The dispute involves Chengetedzai Depository Company, the Securities and Exchange Commission of Zimbabwe (SECZim) and the Finance ministry.

 CDC sought a review of a di[1]rective issued by the capital markets regulator on 15 October 2021 on the basis that it acted ultra vires the law and failed to observe procedural fairness in issuing the directive giving effect to the transfer of securities from CDC to the Zimbabwe Stock Exchange (ZSE).

Chengetedzai’s monopoly was brought to an end when SECZim issued Directive SS 15/10.2021 in which the capital markets regulator committed transgressions ranging from non-observance of mandatory statutory processes to infringement with contractual and constitutional property rights. CSD’s court application also cites the ZSE as the second respondent.
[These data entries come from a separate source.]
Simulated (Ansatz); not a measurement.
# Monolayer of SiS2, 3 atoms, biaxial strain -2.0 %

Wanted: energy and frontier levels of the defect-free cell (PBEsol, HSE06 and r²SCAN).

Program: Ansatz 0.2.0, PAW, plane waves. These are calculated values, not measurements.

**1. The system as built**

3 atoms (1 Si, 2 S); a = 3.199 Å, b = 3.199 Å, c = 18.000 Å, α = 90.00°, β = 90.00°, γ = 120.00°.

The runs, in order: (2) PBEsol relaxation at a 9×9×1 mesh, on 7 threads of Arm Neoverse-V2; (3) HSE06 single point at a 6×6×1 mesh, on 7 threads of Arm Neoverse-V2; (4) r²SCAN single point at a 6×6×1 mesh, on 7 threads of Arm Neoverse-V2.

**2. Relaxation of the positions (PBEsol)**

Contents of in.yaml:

CDC had argued that the directive amounted to “rules” as defined in section 118(2) of the SECZim Act. For that reason CDC contended that SECZim ought to have followed the procedure laid down in section 118 (6) for promulgating rules.

 In terms of such the capital markets regulator was obliged to submit the rules in draft form for the minister approval and gazetting before rules became effective.

Opposing the application, SECZim through its lawyers Mawere Sibanda Commercial Lawyers and the ZSE which was represented by Kantor and Immerman argued that the CDC had no locus standi to sustain the proceedings and the entity had approached the courts in haste before exhausting domestic remedies provided for under the SECZim.

 Presiding over the case, High Court judge Justice Joseph Chilimbe ruled that the applicant had an obligation to prove that the Securities and Exchange Commission, which was cited as the first responded in the court papers had acted outside the law.

“It (CDC) has not been able to discharge the onus on the grounds that it raised. It will not therefore not access the relief prayed for,” Justice Chilimbe ruled.

“And so apart from stating that this dispute does not justify calls by either side for punitive costs; It will be therefore ordered that the application be hereby dismissed with costs.